Palm aims to stake out industry role with new offerings


Published: Friday, January 8, 2010 at 11:16 a.m.
Last Modified: Friday, January 8, 2010 at 11:16 a.m.

LAS VEGAS — Palm's news conference at last year's Consumer Electronics Show marked the beginning of its comeback story. This year, Palm seemed determined to show that its story still has some life to it.

The smart phone maker announced at CES on Thursday a long-awaited deal with Verizon, the largest carrier in the United States, to sell phones using Palm's new operating system. The company also unveiled two new phones, said it is opening up its application store to all programmers, and announced new capabilities for its webOS software that will help it keep pace with — or even surpass — rival operating systems.

"Last year, we said Palm was back, and we meant it," company CEO Jon Rubinstein said.

But the company has fallen far behind rivals like Apple and Google in sales and available applications. And the competition it faces is only going to get stronger, said Ken Dulaney, a mobile-phone industry analyst with technology research firm Gartner.

"Palm's got a tough, tough mountain to climb here," he said.

Rubinstein and the company left some important questions unanswered.

Most notably, it didn't say how many webOS devices the company has sold since it launched the Palm Pre in June. It also didn't say how much Verizon will charge for the new phones, which are updated versions of the Pre and Pixi, which the company launched in November. And while Palm officials said there are now more than 1,000 programs available in the company's application store, they didn't say how many applications Palm customers have actually downloaded and installed on their phones.

Palm representatives also declined to confirm reports that AT&T plans to offer two webOS phones this year.

Palm has struggled to maintain the buzz it generated at CES last year, when it won a "Best in Show" award and its new operating system and Pre phone drew accolades from the press. Since then, the company's efforts have largely been overshadowed by the continued success of Apple's iPhone and developments surrounding Google's Android operating system and the phones running it.

Still, the latest announcements could give Palm a boost. Previously, the only U.S. carrier that offered webOS phones was Sprint, which has far fewer subscribers than either Verizon or AT&T, the nation's No. 2 carrier. Having webOS phones on Verizon gives Palm a much larger potential market than it had previously.

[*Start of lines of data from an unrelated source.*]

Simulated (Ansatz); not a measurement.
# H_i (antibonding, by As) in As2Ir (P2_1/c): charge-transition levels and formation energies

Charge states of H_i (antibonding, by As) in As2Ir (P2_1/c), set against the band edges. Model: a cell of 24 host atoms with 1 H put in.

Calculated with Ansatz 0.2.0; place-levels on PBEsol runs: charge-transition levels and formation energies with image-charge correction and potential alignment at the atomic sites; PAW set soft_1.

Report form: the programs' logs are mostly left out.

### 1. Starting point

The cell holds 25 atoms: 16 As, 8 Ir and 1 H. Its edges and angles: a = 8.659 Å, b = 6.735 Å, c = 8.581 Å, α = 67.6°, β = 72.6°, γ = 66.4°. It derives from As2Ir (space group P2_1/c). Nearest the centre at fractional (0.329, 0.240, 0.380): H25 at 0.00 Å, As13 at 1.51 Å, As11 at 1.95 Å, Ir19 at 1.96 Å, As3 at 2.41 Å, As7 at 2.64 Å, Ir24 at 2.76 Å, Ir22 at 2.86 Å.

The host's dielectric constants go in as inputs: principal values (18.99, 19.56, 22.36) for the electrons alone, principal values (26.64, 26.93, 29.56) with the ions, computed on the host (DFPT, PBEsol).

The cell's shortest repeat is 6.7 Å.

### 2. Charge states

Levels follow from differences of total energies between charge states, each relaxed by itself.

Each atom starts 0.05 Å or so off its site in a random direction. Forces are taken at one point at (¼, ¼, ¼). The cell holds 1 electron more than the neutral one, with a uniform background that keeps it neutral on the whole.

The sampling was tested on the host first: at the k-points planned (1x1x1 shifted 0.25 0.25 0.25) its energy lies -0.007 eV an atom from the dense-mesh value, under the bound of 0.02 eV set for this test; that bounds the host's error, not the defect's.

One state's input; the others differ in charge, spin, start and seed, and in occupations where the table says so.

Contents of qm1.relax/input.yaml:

The updates in the Palm Pre Plus and the Palm Pixi Plus address some of the shortcomings of their predecessors. The Pre Plus will have 16 gigabytes of internal memory, double that in the original Pre. Palm added a Wi-Fi antenna to the Pixi Plus, a glaring omission in the previous version, which will allow users to gain access to the Web and send e-mail via home networks.

The latest update to webOS will add video recording capabilities to Palm devices, a feature that's proved popular on the latest iPhone. And Palm is giving developers a new set of tools that will allow them to create more sophisticated applications, including games with three-dimensional graphics.

That capability comes as the iPhone and its iPod touch sibling have become important handheld game devices. The new capabilities in webOS could allow software developers to create games for Palm phones that are every bit as sophisticated as those for the iPhone. Electronic Arts, for example, demonstrated versions of its "Sims 3" and "Need for Speed" games for webOS that it began offering in Palm's application store Thursday.

Palm also announced a coming feature that's not yet planned for the iPhone: support for Adobe's Flash software. Much of the video available on the Web, and many interactive games and programs, are delivered through Flash. By offering Flash — through a software download that is expected to be available later this year — Palm will allow webOS users to access more Web content than they could on the iPhone.

The company also is opening its application store to all software developers. Previously, Palm had allowed only a few hand-picked programmers to offer applications in its store. The company said some of its software tools have been downloaded some 85,000 times. Such interest could indicate a rapid expansion in the number of programs available in its store.

Still, Palm has some big challenges ahead of it. Application developers tend to flock to platforms that have the greatest number of users. The total number of programs available on webOS are likely to remain limited until Palm is able to ramp up sales of its phones. But the lack of diversity in applications could well limit the appeal — and sales — of its phones.

And the move to Verizon comes as the carrier has made a big commitment to Android. Verizon heavily promoted Motorola's Droid phone last year and plans to roll out a slew of new Android models this year. Analysts have already questioned the degree to which Verizon will support the webOS phones.